KARACHI: The one thing that bothers architect and urban planner Arif Hasan is when people go on about how good, law-abiding and peaceful Pakistan used to be.
“The Pakistan I remember was not like this,” he said while speaking at the Irtiqa Institute of Social Sciences on Saturday evening. He added that people remembered that time when rules were followed because there was a cruel or dictatorial power behind it.
Mr Hasan was invited by the institute to talk about social change and its impact on Pakistani society.
He started the session by talking about how around 20 years ago research had indicated that there would be a social revolution in Pakistan where women would play a significant role.
He tried to explain social change in the country by sharing a personal story from 1968 when he was taking some French journalist and friends from Sukkur to Larkana. He said that during their journey, they met a man who was travelling in a bullock cart that “looked like it was right out of Mohenjo Daro”. He said the Frenchman wanted to take a photograph but the man driving the cart jumped out, apologised and said that he would never come in front of his car again.
Today, he said, this would not happen. According to Mr Hasan, this was because of social change. He said that from a primarily agricultural and artisanal system which was self-sufficient, people had moved on.
Impacts of social change discussed
To explain his point further, Mr Hasan went on to explain the feudal system and how the British had set it up as a part of their power sharing formula where the landlords’ decision could not be challenged by the farmer.
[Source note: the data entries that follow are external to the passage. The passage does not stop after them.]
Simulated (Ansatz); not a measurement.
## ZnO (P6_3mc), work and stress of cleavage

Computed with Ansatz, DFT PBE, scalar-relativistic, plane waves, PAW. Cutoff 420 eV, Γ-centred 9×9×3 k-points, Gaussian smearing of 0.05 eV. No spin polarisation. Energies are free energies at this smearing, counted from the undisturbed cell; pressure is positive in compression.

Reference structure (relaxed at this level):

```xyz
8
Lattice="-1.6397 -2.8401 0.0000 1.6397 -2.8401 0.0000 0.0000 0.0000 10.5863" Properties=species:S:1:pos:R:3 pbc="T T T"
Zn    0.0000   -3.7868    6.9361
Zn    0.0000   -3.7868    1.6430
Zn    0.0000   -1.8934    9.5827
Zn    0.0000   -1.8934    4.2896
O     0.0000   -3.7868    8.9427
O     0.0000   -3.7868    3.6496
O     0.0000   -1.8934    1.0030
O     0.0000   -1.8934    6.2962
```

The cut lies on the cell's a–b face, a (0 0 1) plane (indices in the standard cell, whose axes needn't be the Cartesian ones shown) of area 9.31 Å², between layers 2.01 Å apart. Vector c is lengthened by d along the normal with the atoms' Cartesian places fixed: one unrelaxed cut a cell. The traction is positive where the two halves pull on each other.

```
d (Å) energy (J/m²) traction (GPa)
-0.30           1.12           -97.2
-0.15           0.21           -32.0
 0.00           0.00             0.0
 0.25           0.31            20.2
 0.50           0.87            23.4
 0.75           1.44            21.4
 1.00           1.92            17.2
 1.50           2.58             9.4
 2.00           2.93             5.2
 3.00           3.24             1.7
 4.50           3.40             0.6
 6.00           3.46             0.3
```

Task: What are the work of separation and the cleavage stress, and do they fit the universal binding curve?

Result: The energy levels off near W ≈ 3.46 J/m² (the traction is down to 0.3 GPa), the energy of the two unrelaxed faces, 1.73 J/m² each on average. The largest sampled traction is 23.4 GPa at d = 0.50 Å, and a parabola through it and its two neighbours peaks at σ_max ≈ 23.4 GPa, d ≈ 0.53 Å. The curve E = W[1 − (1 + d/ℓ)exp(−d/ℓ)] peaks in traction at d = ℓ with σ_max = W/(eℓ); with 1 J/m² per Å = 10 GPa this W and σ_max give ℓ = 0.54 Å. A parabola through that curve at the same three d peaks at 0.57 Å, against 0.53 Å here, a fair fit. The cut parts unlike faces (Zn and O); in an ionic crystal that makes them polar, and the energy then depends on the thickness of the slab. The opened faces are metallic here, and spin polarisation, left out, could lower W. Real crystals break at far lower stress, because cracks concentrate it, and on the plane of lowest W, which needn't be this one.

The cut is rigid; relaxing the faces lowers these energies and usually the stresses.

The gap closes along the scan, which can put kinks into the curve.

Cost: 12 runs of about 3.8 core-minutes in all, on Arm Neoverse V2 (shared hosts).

This system, he said, did not let the kissan/farmer remain independent but “like a slave dependent on the landowner”.
Mr Hasan then went on to talk about the Ayub era and green revolution technologies. He said the new system brought in capitalism which led to breaking away from the traditional caste system and later the panchayat.
He said that breaking away from these systems gave families freedom. He added that in a joint family system, there used to be one breadwinner and one person who used to run the house — when a nuclear family started making more money, they didn’t stay with the joint family. This, in the long run, he explained, gave more freedom and power to women.
He also talked about early migration to the city and how the caste based system became more class based.